Corporate storage company Nasuni is using the time-honored technique of white paper scare tactics to try to roll back the inexorable adoption of Dropbox in the enterprise. In a report entitled Shadow IT in the Enterprise, the company collates some interesting stats:
One out of five of 1,300 business users surveyed said they use the consumer file-sync-and-share system [Dropbox] with work documents, according to new research by Nasuni, an enterprise storage management company. And, half of those Dropbox users do this even though they know it’s against the rules.
The most blatant offenders are near the top of the corporate heap — VPs and directors are most likely to use Dropbox despite the documented risks and despite corporate edicts. C-level and other execs are the people who brought their personal iPads and iPhones into the office in the first place and demanded they be supported.

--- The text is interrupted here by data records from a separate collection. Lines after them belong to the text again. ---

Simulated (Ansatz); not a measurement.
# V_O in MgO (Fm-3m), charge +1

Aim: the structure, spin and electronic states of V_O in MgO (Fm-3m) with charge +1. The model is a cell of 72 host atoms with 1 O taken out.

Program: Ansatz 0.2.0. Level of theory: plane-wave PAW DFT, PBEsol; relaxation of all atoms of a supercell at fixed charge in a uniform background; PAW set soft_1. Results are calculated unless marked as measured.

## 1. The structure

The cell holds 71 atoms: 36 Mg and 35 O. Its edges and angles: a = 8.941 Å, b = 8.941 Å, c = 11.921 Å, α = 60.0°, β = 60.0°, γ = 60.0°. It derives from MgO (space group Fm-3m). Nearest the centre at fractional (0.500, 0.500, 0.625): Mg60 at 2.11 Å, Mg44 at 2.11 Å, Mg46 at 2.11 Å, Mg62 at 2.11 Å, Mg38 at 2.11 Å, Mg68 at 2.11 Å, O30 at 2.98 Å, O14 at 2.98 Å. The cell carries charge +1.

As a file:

These findings should not be news to anyone who’s been paying attention. Dropbox, the popular service that consumers use to store and share photos, files and other documents, has become the proxy for “shadow IT” — technology that comes inside a corporation but is beyond the control and tracking of corporate IT departments.
The fear mongering — this is insecure, what happens when people leave the firm, etc. — won’t work, and for a few simple reasons:
- Dropbox fills a fundamental gap that even modern operating systems like iOS and Android share, which is synchronization of files across a range of devices. Yes, corporate solutions can work the same way, but increasingly, the devices are owned by the workforce, and used for many purposes.
- Dropbox integrates with a wide range of other apps, such as work media and task management tools. Sharing files is not an end in itself, but generally is an aspect of a larger activity or business process.
- Perhaps the most important economic driver of Dropbox adoption: the proportion of freelance workers involved in today’s economy is growing, and has been projected to be the source of over 50% of all professional work performed. These ronin are not outfitted by corporate IT, but they are actively doing work that is critical to the business, and they can easily share the outputs of their efforts via Dropbox.
There are a large number of risks that business is confronted by today, and while some documents may contain information that is so sensitive that its disclosure could be significant, the great majority of files don’t fall into that category. The larger risks to business are issues like agility, time-to-market, and lowering costs: adaptations that increasingly lead to outsourcing work. As I wrote in the recently released Work Media Sector Roadmap:
More and more creative and professional work is being outsourced, and more workers now work remotely or from many locations at different times and with geographically dispersed teams. Looking at this from a sociological viewpoint, work is increasingly being performed by people cooperating in relatively short-term work relationships, contrasted with the longer-lived work relationships of earlier decades. The length of jobs, projects, and assignments seems to be shortening, and nearly all professionals will say that the basic tempo of work seems to be accelerating. This puts a premium on fast-twitch response, a heightened importance on being able to switch gears individually and organizationally, and the ability to keep a situational awareness of all the projects that make up our workscapes. Obviously, people will gravitate to software tools that help them deal with this world of work situations that are accelerated but looser, as well as tools that help them get up to speed on new projects as quickly as possible.
This is clearly a higher priority than the marginal issue of securing every marketing report, or sales deck.